When bnxt_init_one() fails during initialization (e.g., bnxt_init_int_mode returns -ENODEV), the error path calls bnxt_free_hwrm_resources() which destroys the DMA pool and sets bp->hwrm_dma_pool to NULL. Subsequently, bnxt_ptp_clear() is called, which invokes ptp_clock_unregister().
Since commit a60fc3294a37 ("ptp: rework ptp_clock_unregister() to disable events"), ptp_clock_unregister() now calls ptp_disable_all_events(), which in turn invokes the driver's .enable() callback (bnxt_ptp_enable()) to disable PTP events before completing the unregistration.

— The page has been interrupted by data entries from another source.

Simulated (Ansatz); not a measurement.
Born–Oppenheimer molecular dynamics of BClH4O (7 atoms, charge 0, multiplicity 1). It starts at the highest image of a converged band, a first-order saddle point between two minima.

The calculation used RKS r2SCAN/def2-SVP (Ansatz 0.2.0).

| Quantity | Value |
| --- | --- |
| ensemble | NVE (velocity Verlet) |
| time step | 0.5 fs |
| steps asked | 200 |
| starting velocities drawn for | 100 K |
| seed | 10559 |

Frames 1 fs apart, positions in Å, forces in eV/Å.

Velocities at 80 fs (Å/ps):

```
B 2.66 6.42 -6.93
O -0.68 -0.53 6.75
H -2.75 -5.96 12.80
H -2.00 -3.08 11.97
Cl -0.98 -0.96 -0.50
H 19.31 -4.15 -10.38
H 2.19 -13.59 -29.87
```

bnxt_ptp_enable() attempts to send HWRM commands via bnxt_ptp_cfg_pin() and bnxt_ptp_cfg_event(), both of which call hwrm_req_init(). This function tries to allocate from bp->hwrm_dma_pool, causing a NULL pointer dereference:
bnxt_en 0000:01:00.0 (unnamed net_device) (uninitialized): bnxt_init_int_mode err: ffffffed KASAN: null-ptr-deref in range [0x0000000000000028-0x000000000000002f] Call Trace: __hwrm_req_init (drivers/net/ethernet/broadcom/bnxt/bnxt_hwrm.c:72) bnxt_ptp_enable (drivers/net/ethernet/broadcom/bnxt/bnxt_ptp.c:323 drivers/net/ethernet/broadcom/bnxt/bnxt_ptp.c:517) ptp_disable_all_events (drivers/ptp/ptp_chardev.c:66) ptp_clock_unregister (drivers/ptp/ptp_clock.c:518) bnxt_ptp_clear (drivers/net/ethernet/broadcom/bnxt/bnxt_ptp.c:1134) bnxt_init_one (drivers/net/ethernet/broadcom/bnxt/bnxt.c:16889)
Lines are against commit f8f9c1f4d0c7 ("Linux 6.19-rc3")
Fix this by clearing and unregistering ptp (bnxt_ptp_clear()) before freeing HWRM resources.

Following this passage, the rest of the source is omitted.